Yesterday I had my first attempt at using the Votapedia audience response system. For those that don’t know it, it’s a web-based thing that’s come out of CSIRO in Australia, and in the broadest of broad terms it gives a teacher (me) the facility to do a Who Wants to be a Millionaire? ask-the-audience question. Last year, I gave all my students cards (actually, bits of paper) with A, B, C, and D on them, so when I ask a question they can vote on it. I use this as part of formative assessment in each lecture – first so that I know whether my students have understood the point I was trying to make, and secondly so that the student knows whether they’ve grasped it or whether they need to do some work on it, and thirdly as a tool for allowing peer discussion.
Ideally, I’d use audience clickers, (as in WWTBAM) but they haven’t yet made an appearance at Waikato, so Votapedia is a cheap imitation. Here, the user (me) sets up an account on Votapedia (www.urvoting.com) and enters his or her question into the system through the web. When ready, the question is ‘activated’, and the students get to see the question, possible responses, and phone numbers to ring to vote. The votes are tallyed automatically and displayed nicely on a bar graph.
Sounds easy? Well, here are my experinces. I’m not the only person to have blogged about this, e.g. see https://davidtjones.wordpress.com/category/ilecture/votapedia/ .
First, registering wasn’t totally straightforward, and I had to call in our IT people to advise, but got there in the end. Once I was a bona-fide user, setting up the questions was a piece-of-cake. However, in the lecture room yesterday morning it all got a bit muddled. First, the room happens to be in the basement of the world’s most ugly (now that the Tricorn centre in Portsmouth has been demolished) reinforced concrete building. About quarter of the class couldn’t get mobile phone reception. Then, it seemed that responses were very slow to come in. From someone voting, it was many, many seconds before the response was noted by the system. People were confused about whether their vote had got through (the call ‘drops’) and a voter hears a number not obtainable tone.

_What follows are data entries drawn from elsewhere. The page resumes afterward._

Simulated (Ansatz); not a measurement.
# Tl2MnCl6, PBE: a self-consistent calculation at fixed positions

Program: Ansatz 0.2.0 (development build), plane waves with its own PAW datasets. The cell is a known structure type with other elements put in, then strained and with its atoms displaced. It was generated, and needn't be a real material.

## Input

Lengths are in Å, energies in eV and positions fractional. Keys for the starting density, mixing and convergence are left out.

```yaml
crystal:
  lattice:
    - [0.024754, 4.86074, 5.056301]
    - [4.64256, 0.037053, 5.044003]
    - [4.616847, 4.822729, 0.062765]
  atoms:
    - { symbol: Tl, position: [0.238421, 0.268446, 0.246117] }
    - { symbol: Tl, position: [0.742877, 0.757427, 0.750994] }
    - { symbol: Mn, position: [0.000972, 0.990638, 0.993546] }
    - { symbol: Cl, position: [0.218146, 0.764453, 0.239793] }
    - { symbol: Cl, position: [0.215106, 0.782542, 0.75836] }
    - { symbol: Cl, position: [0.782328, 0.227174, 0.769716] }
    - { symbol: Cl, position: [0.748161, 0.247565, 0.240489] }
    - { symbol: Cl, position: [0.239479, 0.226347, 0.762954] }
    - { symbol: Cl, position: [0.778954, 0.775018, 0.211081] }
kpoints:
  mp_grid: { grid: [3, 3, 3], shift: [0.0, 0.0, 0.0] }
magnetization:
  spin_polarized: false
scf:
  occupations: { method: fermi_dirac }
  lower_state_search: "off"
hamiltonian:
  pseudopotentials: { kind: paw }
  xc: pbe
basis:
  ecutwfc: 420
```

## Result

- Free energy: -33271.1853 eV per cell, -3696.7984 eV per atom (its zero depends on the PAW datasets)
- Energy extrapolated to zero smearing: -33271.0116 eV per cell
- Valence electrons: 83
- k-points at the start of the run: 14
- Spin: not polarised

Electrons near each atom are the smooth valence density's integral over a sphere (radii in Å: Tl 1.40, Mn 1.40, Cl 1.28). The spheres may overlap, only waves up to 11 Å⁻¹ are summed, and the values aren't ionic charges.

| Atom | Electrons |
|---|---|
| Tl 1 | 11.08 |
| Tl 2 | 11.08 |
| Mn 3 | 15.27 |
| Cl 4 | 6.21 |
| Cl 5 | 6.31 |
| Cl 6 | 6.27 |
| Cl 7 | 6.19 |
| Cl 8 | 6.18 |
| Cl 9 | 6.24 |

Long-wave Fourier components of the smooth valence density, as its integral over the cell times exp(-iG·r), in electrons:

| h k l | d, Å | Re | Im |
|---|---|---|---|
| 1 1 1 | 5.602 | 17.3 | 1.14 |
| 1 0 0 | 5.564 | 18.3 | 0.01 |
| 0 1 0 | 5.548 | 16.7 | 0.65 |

But, perhaps most significantly, only about a third the class actually voted, whereas with the A, B, C, D cards it was close to 100%. Of course, some of them couldn’t get reception, some of them might not have had the cellphone with them (what, students not have their phone glued to their hand?), and some might not have believed me when I said it wouldn’t cost them anything. Perhaps some just couldn’t be bothered – given that I had no real way of knowing whether they were voting or not. To get formative assessment to work properly, I need a decent chunk of the class to vote.
I’m going to give it another go, and then as a class we’ll make a decision on whether to stick at it or go back to the cards. From my point of view, if only a third of the class votes, for whatever reason, it won’t be worth the fuss.